Passionate response is called for when voluntary mining reforms fail, putting people’s lives and the reputation of our nation at stake.
I wish to respond to the letter by Dr. R.N. Hargreaves (Nelson Star, September 5, 2012) in which he criticizes the Reverend Emilie Smith’s recent presentation in Nelson about Canadian mining activity in Latin America.
Last week, Guatemalan authorities arrested the former chief of security of the Canadian company Skye Resources, a subsidiary of Hudbay Minerals, on charges of murder of community leader and school teacher Adolpho Ich, who opposed the company’s mine. While Dr. Hargreaves dismissed Reverend Smith’s call to ban Canadian mining in Latin America asserting the primacy of dialogue, it is crucial to recognize that such a call arises from the pain of witnessing pervasive human rights violations by Canadian mining companies over many years, none of which appear to be addressed by dialogue to date.
Some of the most egregious injustices that people opposed to Canadian companies such as Goldcorp, Pacific Rim, Hudbay Minerals, Blackfire Exploration, and Fortuna Silver have experienced in Central America and which have been documented include murder, the gang rape of women, and ongoing death threats to community leaders. I have personally witnessed significant social disruption, health harms (skin lesions, loss of hair, depression, community divisions), reduced potable water, noise pollution, poor air quality, and weakened adobe homes due to blasting while visiting villagers of San Miguel Ixtahuacan, home to Goldcorp’s Marlin mine as a nursing instructor with senior level nursing students since 2007.

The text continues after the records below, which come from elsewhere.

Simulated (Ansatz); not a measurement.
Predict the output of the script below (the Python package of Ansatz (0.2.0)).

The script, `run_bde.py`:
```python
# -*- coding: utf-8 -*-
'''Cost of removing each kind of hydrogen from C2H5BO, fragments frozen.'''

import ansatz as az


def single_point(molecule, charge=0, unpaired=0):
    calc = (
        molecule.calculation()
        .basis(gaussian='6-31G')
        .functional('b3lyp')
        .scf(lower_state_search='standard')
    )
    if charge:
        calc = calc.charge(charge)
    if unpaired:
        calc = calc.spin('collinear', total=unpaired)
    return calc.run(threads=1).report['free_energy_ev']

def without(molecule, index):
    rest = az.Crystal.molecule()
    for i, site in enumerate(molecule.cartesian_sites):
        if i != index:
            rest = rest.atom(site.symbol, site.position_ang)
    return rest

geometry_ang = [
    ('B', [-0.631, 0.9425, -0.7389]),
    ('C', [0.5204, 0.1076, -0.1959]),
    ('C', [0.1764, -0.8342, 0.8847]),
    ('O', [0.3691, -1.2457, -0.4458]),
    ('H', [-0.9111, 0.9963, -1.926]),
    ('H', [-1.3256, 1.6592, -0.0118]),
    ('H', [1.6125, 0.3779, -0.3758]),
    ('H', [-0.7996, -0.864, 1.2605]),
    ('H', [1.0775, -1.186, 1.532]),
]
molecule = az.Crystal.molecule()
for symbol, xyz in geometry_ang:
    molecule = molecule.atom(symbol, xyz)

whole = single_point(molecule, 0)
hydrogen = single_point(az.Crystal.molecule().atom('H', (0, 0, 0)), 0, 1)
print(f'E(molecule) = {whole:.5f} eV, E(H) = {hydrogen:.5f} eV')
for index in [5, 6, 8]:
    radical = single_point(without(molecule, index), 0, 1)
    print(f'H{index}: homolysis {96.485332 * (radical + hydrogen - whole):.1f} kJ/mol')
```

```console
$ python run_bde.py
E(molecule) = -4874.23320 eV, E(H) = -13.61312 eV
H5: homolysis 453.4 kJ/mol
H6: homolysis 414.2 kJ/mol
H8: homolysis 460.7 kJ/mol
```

All of this information is carefully documented and available through a number of reputable organizations including the United Church of Canada, the Canadian Catholic Organization of Development and Peace, the Mennonite Central Committee, Amnesty International Canada, and the Diocese of San Marcos in Guatemala. It has been documented on CTV’s W5 and on CBC’s The Current.
Substandard practices by some Canadian mining companies are generating concern in other parts of the world as well. In a precedent-setting decision, the government of Norway withdrew its pension plan funding from Barrick Gold’s Porgera mine in Papua New Guinea in 2009 due to “severe environmental damages as a direct result of its operations.” This and similar examples show that voluntary corporate social responsibility advocated by both the mining sector and federal government in response to civic pressure has failed.
I strongly believe that we can make a difference. The arrest of the Skye resources employee that I mentioned previously would never have occurred if the general public and our civic organizations had not brought this case to light, exerted pressure on Hudbay Minerals/Skye Resources, and brought legal proceedings against the company before the Canadian courts.
I urge everyone to continue to press for change. Investigate your ethical investment fund and pension plan portfolio — you may find that you are unwittingly investing in some of these companies—and push for tighter ethical standards.
Research Bill C-323, advanced by MP Peter Julian to address violations of voluntary corporate social responsibility by the mining sector. Speak to others about it, write letters and sign petitions calling for its approval. Trust that such actions are not in vain; that while those who actually planned the murder of Adolfo Ich are not currently on trial, each action that we take to shed light on these injustices brings those people one step closer to answering for their actions in our judicial system.
Our lives of dignity which we rightfully value are inextricably bound to the lives of others whose natural resources enable us to have cars, cell phones, and pension plans that shape our retirement dreams.